Ada Limón is the author of six books of poetry, including The Carrying, which won the National Book Critics Circle Award and was named a finalist for the PEN/Jean Stein Book Award. Her book Bright Dead Things was nominated for the National Book Award, the National Book Critics Circle Award, and the Kingsley Tufts Poetry Award. Her work has been supported most recently by a Guggenheim Fellowship. She is the new host of American Public Media’s weekday poetry podcast, The Slowdown. She grew up in Sonoma, California and now lives in Lexington, Kentucky where she writes and teaches remotely. She is the 24th Poet Laureate of the United States.
Judges’ Citation
Again and again the clarity of vision and depth of emotion in this lovely book turns the ordinary on its head, asking us to slow down, to see the world askew, and thus anew.

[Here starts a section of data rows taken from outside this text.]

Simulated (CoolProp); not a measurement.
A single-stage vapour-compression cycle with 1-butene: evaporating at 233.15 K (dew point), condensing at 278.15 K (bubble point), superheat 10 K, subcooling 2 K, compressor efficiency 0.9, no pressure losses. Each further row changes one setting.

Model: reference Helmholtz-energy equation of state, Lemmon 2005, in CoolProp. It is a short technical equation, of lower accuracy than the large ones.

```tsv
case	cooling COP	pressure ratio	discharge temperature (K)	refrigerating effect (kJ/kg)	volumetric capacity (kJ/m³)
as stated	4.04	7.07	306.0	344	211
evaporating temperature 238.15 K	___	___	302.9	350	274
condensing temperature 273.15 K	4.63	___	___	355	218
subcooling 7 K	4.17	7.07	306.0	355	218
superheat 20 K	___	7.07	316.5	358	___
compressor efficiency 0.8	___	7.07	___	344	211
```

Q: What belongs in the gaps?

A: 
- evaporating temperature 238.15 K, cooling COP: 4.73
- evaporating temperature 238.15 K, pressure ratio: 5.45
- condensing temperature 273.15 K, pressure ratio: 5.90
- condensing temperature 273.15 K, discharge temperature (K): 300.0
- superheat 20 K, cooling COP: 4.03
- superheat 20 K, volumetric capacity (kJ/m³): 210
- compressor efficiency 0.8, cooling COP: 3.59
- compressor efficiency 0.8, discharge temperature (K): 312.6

Again and again the clarity of vision and depth of emotion in this lovely book turns the ordinary on its head, asking us to slow down, to see the world askew, and thus anew. Tinged with grief and longing, and buoyed by wonder in the natural world and the possibility of human connection, these are poems that seem to move effortlessly—in the way that only a deft touch can do. The precision of syntax—at once plainspoken and fiercely lyrical—unfolds its revelations masterfully and with a kind of grace that is often heartbreaking. The Hurting Kind is a marvel.
Selected poems
by Ada Limón
Why did I never see it for what it was:
abundance? Two families, two different
kitchen tables, two sets of rules, two
creeks, two highways, two stepparents
with their fish tanks or eight-tracks or
cigarette smoke or expertise in recipes or
reading skills. I cannot reverse it, the record
scratched and stopping to that original
chaotic track. But let me say, I was taken
back and forth on Sundays and it was not easy
but I was loved each place. And so I have
two brains now. Two entirely different brains.
The one that always misses where I’m not,
and the one that is so relieved to finally be home.
Copyright © 2022 by Ada Limón, The Hurting Kind, Corsair Poetry
Joint Custody
On the black wet branches of the linden,
still clinging to the umber leaves of late fall,
two crows land. They say, Stop, and still I want
to make them into something they are not.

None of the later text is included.